Life Altering Postgresql Patterns

by: Ethan McCue

Believe it or not, I don't think that title is clickbait.

There is a set of things that you can do when working with a Postgres database which I have found made my and my coworker's lives much more pleasant. Each one is by itself small, but in aggregate have a noticeable effect.

Use UUID primary keys

UUIDs have downsides

But I've found those to be far outweighed by the upsides

CREATE TABLE person(
    id uuid not null default gen_random_uuid() primary key,
    name text not null
)

Give everything created_at and updated_at

It's not a full history, but knowing when a record was created or last changed is a useful breadcrumb when debugging. Its also something you can't retroactively get unless you were recording it.

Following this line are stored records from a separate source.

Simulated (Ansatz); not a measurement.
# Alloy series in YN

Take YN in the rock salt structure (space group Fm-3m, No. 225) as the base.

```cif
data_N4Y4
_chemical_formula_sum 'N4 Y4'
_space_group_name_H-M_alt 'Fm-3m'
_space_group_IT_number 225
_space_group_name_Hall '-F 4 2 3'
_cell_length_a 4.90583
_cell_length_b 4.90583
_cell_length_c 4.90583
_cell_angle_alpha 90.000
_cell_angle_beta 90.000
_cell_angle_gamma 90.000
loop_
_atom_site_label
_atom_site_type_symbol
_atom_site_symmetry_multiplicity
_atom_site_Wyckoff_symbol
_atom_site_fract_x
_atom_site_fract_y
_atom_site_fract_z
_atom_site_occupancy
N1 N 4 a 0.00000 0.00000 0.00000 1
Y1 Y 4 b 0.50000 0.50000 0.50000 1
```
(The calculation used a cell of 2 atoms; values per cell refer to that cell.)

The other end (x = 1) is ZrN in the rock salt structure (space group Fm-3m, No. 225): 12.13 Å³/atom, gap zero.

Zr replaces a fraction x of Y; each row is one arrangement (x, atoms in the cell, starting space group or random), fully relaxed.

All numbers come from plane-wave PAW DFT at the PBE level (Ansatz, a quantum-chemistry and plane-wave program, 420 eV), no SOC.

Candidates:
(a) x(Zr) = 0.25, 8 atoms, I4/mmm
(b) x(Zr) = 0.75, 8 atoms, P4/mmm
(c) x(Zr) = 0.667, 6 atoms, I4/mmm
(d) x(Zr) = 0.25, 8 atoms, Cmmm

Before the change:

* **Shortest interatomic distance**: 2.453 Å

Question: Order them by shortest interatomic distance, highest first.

So just always slap a created_at and updated_at on your tables. You can maintain updated_at automatically with a trigger.

CREATE TABLE person(
    id uuid not null default gen_random_uuid() primary key,
    created_at timestamptz not null default now(),
    updated_at timestamptz not null default now(),
    name text not null
);

CREATE FUNCTION set_current_timestamp_updated_at()
    RETURNS TRIGGER AS $$
DECLARE
_new record;
BEGIN
  _new := NEW;
  _new."updated_at" = now();
RETURN _new;
END;
$$ LANGUAGE plpgsql;

CREATE TRIGGER set_person_updated_at
    BEFORE UPDATE ON person
    FOR EACH ROW
    EXECUTE PROCEDURE set_current_timestamp_updated_at();

You need to create the trigger for each table, but you only need to create the function once.

on update restrict on delete restrict

When you make a foreign key constraint on a table, always mark it with on update restrict on delete restrict.

This makes it so that if you try and delete the referenced row you will get an error. Storage is cheap, recovering data is a nightmare. Better to error than do something like cascade.

CREATE TABLE person(
    id uuid not null default gen_random_uuid() primary key,
    created_at timestamptz not null default now(),
    updated_at timestamptz not null default now(),
    name text not null
);

CREATE TABLE pet(
    id uuid not null default gen_random_uuid() primary key,
    created_at timestamptz not null default now(),
    updated_at timestamptz not null default now(),
    name text not null,
    owner_id uuid not null references person(id)
                on update restrict
                on delete restrict
);

Use schemas

By default, every table in Postgres will go into the "public" schema. This is fine, but you are missing out if you don't take advantage of your ability to make new schemas.

Schemas work as namespaces for tables and for any moderate to large app you are going to have a lot of tables. You can do joins and have relationships between tables in different schemas so there isn't much of a downside.

CREATE SCHEMA vet;

CREATE TABLE vet.person(
    id uuid not null default gen_random_uuid() primary key,
    created_at timestamptz not null default now(),
    updated_at timestamptz not null default now(),
    name text not null
);

CREATE TABLE vet.pet(
    id uuid not null default gen_random_uuid() primary key,
    created_at timestamptz not null default now(),
    updated_at timestamptz not null default now(),
    name text not null,
    owner_id uuid not null references vet.person(id)
                on update restrict
                on delete restrict
);

Enum Tables

There are a lot of ways to make "enums" in sql. One is to use the actual "enum types," another is to use a check constraint.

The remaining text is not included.